Pink-footed Goose (Anser brachyrhynchus)



Pink-footed Geese © Andrew Mart

Pink-footed Geese © Andrew Mart

Pinkfeet may be seen flying over many parts of the county, sometimes in spectacularly large skeins, but the Atlas map shows only those birds using a tetrad, found on the ground or water. They breed in Iceland, with a few in eastern Greenland, and winter mostly in northern Britain, with up to three-quarters of them in Scotland (Winter Atlas). Their main wintering areas in England are Lancashire and Norfolk, and there are normally few records south of Cheshire.

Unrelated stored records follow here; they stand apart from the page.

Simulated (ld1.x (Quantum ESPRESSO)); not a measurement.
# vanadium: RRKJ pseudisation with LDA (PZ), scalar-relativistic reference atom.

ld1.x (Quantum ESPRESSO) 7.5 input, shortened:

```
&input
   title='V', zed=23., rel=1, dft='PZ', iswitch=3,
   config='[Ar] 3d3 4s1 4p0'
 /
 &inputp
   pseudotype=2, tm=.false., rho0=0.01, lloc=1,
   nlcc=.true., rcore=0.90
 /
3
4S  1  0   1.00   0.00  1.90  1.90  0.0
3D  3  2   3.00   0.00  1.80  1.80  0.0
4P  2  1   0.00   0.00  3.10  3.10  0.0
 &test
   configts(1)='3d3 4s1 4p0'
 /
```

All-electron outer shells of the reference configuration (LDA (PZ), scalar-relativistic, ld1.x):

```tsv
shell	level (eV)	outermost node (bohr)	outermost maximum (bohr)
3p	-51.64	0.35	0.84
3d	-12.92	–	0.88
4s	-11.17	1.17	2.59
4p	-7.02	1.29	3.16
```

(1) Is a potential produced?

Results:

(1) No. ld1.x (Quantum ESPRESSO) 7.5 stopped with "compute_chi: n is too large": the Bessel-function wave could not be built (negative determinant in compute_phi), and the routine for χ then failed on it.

The Atlas map exaggerates the species’ status in any one year. Most of the records are of odd birds or of small groups comprising up to seven birds, often consorting with Canada Geese and arousing suspicion of their origins. There were just twelve submitted records of flocks, from 41 to 200 birds, eight of them along the edge of the Dee estuary. The others were from the Dee flood plain (SJ44I), two tetrads in the Sandbach flashes in January 2005 when Andy Firth noted that ‘several skeins of up to 250 flew over but a few landed and stayed a while’, and from the Toft area (SJ77N) in winter 2004/ 05 when 120 birds fed on stubble. Apart from this one record on stubble, all the rest were on grassland (either semi-natural or improved agricultural land), saltmarsh or large waterbodies.

The present picture is probably little different from the species’ historical status in the county, although the size of the population now is much larger and shooting pressure much reduced. Many 19th century records of geese are clouded by doubt over the species’ identity, but Coward & Oldham (1900) gave a few examples from the Dee in the last years of the 19th century. They commented that Pink-footed Geese were not often noticed farther inland, and their only examples are two records of birds shot at Tattenhall. A decade later, confidence in identification had obviously advanced and Coward (1910) declared that ‘the Pink-footed Goose is undoubtedly the goose of the Dee Estuary’. The bird was formerly common in the Mersey but was seldom seen on the estuary at the time of their writing; Coward does not mention it, but the opening of the Manchester Ship Canal in 1894 must have made a substantial difference to conditions in the Mersey estuary.

Boyd (1946) commented that they seldom go far from the coast, and noted the perennial problem in 1938 when he was fooled by an escaped aviary bird into thinking it was wild. Bell (1962) gave no records from the first half of the 20th century but listed roughly annual records of birds seen in flight in the 1950s, especially over Hilbre and Wirral. The records in the annual county bird reports from 1964 onwards are almost all of overflying flocks with only odd others, as now.

The notable exception was a significant influx in freezing weather in January/ February 1979, the hardest winter for 16 years and the first since the Lancashire population of Pinkfeet had grown so large (Forshaw 1979). Many of the 20,000 birds quit Lancashire as their feeding areas were blanketed with snow, and 1,150 moved into the Dee estuary, feeding by day in barley stubbles south of Burton and roosting on the estuarine saltmarsh at night. After a week half of these birds left, but more arrived after a few days and the flock built up to 1,500 by mid-February. It was interesting that some of the species’ old Dee haunts were re-visited after a long absence. Lesser flocks were also found elsewhere in the county, notably 227 on fields at Bartington Heath (SJ67D) for a week.

Concentrations, usually fewer than 100 birds, were noted feeding in the county in hard weather during the 1980s, but the 1983 bird report summed up the species’ usual overflying status with the comment ‘as usual, few flocks considered our pastures green or pleasant enough to make them want to land!’